The sad irony is that, in the areas where we have the strongest evidence base about what teachers need to know and be able to do, we often impose the fewest requirements.
In K-12, we impose a lot of requirements on prospective teachers with very little evidence that they make a difference. Yet in early childhood, states often allow teachers to teach without a bachelor’s degree or much training in early childhood development or effective practices. In other words, we’ve got it backwards.

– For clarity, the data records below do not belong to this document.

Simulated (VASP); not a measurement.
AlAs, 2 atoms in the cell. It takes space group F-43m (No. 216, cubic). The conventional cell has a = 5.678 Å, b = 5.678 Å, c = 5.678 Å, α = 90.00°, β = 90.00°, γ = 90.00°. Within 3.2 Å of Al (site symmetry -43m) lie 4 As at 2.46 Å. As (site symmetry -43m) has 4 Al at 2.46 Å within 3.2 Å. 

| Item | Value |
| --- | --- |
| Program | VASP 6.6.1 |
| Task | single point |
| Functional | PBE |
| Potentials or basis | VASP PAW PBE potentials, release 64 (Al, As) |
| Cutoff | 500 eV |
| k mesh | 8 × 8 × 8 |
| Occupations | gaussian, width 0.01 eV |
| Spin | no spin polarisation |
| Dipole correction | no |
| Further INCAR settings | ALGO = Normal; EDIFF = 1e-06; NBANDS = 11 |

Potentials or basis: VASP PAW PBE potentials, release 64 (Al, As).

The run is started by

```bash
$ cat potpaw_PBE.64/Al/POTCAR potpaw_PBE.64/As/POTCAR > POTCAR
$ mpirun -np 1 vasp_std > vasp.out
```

So here’s my modest proposal to add to Chad’s and Ashley’s: Why don’t we flip the equation and transfer a portion of the billions spent annually on teacher preparation (Ashley and Chad calculate some $4.85 billion annually) from K-12 preparation we don’t know works to instead supporting prospective early childhood teachers to develop the skills research shows they need. That doesn’t mean, as some advocates argue, pushing early childhood educators into a system that looks like the current K-12 preparation system–Ashley and Chad make a strong case against that. Rather it means we need to build new systems of early childhood educator preparation that reflect the research and evidence on quality early childhood teaching and what early childhood educators need to know, and also incorporate many of the principles Chad and Ashley outline to overall K-12 teacher prep. (I’d also argue that we should then expand that system to prepare teachers and leaders for the early elementary grades and as well–but that’s a topic for another blog post).